Leroy Hoard: "If you need one yard, I'll get you three yards...if you need three yards, I'll get you three yards...if you need ten yards, I'll get you three yards." One of the most underrated/hilarious sports quotes we've had in this town...and for that, you've made my pristine list.
Charles Thomas: Most underrated player on the team that never existed. The 1997 Final Four run still brings back a lot of memories for me. Charles was one of my favorites. He didn't get a lot of clock, but he shot the ball well and defended even better. You could tell he was a basketball player (not just an athlete...as are most these days). After the year was through though, he transferred to Eastern Kentucky.
Tony Campbell: This guy was automatic on mid-range jumpers. His whole game was running defenders off baseline screens to catch and shoot the ball. Averaged around 16-19 points per game just doing this for a crappy Timberwolves team. But, he did it within the flow of the game...not forcing the issue like some players do these days...cough intheircontractyear cough MikeJames. Sorry...I haven't gotten my flu shot yet.
Paris Hamilton: Bust. Sid Hartman loved to throw out your name in the Jottings section as if you were going to be the savior of the Gophers Football program...so the pinnacle of your career is being a close, personal friend to Sid Hartman.
Shane Schilling: Drug Bust. I don't even know where to begin with this guy. His basketball career started to decline after his junior year of high school. Then as Bill Simmons would put it...he entered the "Tyson Zone". He randomly runs across Interstate 94 in the middle of the night (probably high off his ass) and was caught. He's charged with felonies of auto theft and receiving stolen property. Has a separate incident where he has a stand off with the police shouting "f****** pigs" at them while he is high on methamphetamine. Shane...you grew up in Minnetonka (or at least around that community)...you've even had some officers in your hometown area give you the benefit of the doubt and let you off on instances where they should have charged your ass. You're pathetic.

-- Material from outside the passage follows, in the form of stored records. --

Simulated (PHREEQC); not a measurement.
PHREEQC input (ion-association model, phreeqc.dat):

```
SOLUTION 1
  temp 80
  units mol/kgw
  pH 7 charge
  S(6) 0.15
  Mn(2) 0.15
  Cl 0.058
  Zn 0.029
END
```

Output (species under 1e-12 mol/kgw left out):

Tony Fiore: Prime example of why the win-loss record for a pitcher doesn't mean squat. Tony racked up an astonishing 10 wins pitching solely in middle relief during the 2002 campaign. After a short stint with the Twins in 2003, he was released and never reached the Major League level again.
Eddie Ortega: A very obscure memory...Ortega was an infielder for the St. Paul Saints...and every time he was up to bat...the announcer went all out on his last name,"Ort-eeegggaaa" similar to how Bob Casey hollered out "Kiirrbbbbyyyy" Puckett. Did you know Rey Ordonoz, Mike Mimbs, Kevin Millar, Leon Durham and Minnie Minoso were all on this same team in 2003 as well...?? And I remember Eddie Ortega of all people.
Jimmy Rodgers: I don't bash coaches...ok, yeah I do...but, only the ones I don't like. I don't think I can bash any coaches (except for Wittman) that the Timberwolves have had in their whole history...simply, because 1. the coaches haven't been around that long and 2. because they just haven't had enough talent on a consistent basis to even have high enough expectations to evaluate the coaches' on a serious basis. Jimmy Rodgers didn't even make it a year and a half with the club. But, his hair will forever live with me. He was balding on top, but he rocked the permed curls flowing on the sides and back...it was classic.